Within the lower 48, Appalachian ecosystems stand out for their incredible biodiversity. Covering an area of 737,000 square miles and home to tens of thousands of species, these mountain ecosystems have played, and will continue to play, critical roles in enabling species movements as the climate changes.
The Appalachian Mountains transect 13 states. Taking into account all of the federal agencies, state agencies, tribes, and nonprofit organizations that share responsibility for their protection, the Appalachian Mountain range is a prime example of the management challenges that will arise as species face new, growing threats.
Schenk said that there is one issue that is well worth noting: our state lines. Long ago, state borders were drawn largely without considering certain ecological features.
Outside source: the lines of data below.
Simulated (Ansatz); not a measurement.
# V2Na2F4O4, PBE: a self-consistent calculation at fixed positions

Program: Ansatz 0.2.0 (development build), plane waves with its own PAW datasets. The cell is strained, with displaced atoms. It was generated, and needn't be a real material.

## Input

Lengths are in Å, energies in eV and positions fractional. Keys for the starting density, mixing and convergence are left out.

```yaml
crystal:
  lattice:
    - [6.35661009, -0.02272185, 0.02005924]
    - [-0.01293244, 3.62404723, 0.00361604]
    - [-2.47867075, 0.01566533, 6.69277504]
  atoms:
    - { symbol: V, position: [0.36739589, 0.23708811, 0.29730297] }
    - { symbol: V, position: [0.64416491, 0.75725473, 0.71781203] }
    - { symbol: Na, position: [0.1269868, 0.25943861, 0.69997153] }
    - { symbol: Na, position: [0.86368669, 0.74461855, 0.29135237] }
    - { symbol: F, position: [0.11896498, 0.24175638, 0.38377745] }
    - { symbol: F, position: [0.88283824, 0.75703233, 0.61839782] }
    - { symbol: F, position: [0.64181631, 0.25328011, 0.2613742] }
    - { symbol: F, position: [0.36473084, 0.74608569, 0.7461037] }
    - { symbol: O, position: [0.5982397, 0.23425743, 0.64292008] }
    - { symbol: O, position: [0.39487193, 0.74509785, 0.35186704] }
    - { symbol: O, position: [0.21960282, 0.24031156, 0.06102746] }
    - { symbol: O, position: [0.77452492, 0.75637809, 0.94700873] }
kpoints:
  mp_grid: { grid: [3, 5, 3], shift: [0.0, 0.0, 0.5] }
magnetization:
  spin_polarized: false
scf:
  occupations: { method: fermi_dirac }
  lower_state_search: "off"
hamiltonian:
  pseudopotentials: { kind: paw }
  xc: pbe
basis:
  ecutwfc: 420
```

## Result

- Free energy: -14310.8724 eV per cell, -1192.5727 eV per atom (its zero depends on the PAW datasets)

“Our boundaries are rarely drawn on the basis of ecosystems, like river basins or watersheds, to begin with,” said Schenk. “If anything, we have done the opposite. Many states have rivers that serve as boundaries. Of course, we didn’t draw political boundaries accounting for the ecology of regions. We drew them for other reasons.”
For those in charge of environmental policy, planning, and management, these artificial boundaries become all the more problematic. Environmental changes are going to inevitably cross these boundaries, which necessitates significant coordination across those boundaries.
“Much that we do as a society to protect species is ultimately tied to fixed geographies,” said Paul Armsworth, an ecologist at the University of Tennessee, Knoxville, and principal investigator on the project. “We protect special places on the landscape in nature reserves or ask state agencies to lead on protecting species found within their borders. But, we are going to need much more flexible and dynamic approaches if we are to continue to protect species as climate change accelerates.”
Researchers believe this kind of collective thinking is going to require cultural and institutional changes within natural resource management agencies and conservation NGOs, and facilitating such changes takes time.
With the help of artificial intelligence, the team will be able to quantify these changes over time and alert state and federal agencies to plan accordingly.
“If all we do is react to change once it has happened, then the conservation community is always going to be in crisis mode, but we can get ahead of the game,” said Bistra Dilkina, the team’s computer science co-PI from the University of Southern California. “If we harness modern computational approaches, we can predict how species will respond to the changing climate and where and when ecological changes are coming on the landscape. Doing so will let us explore what kinds of new governance collaborations are going to be needed to be ready when those changes arrive.”
To explore these issues further, the team is planning to directly engage agency officials and others who are responsible for integrating climate change into State Wildlife Action Plans (SWAPs). With each state adhering to its own plan, coordination to tackle wicked problems, like climate change, can be difficult. Coordination is essential.
“There isn’t tight integration across those state boundaries,” said Schenk. “Folks that make these plans have a responsibility to their state and their state only. They aren’t going to suddenly start making plans for the other states. So, a key question is ‘how do we coordinate, while recognizing that those political boundaries aren’t going away?’”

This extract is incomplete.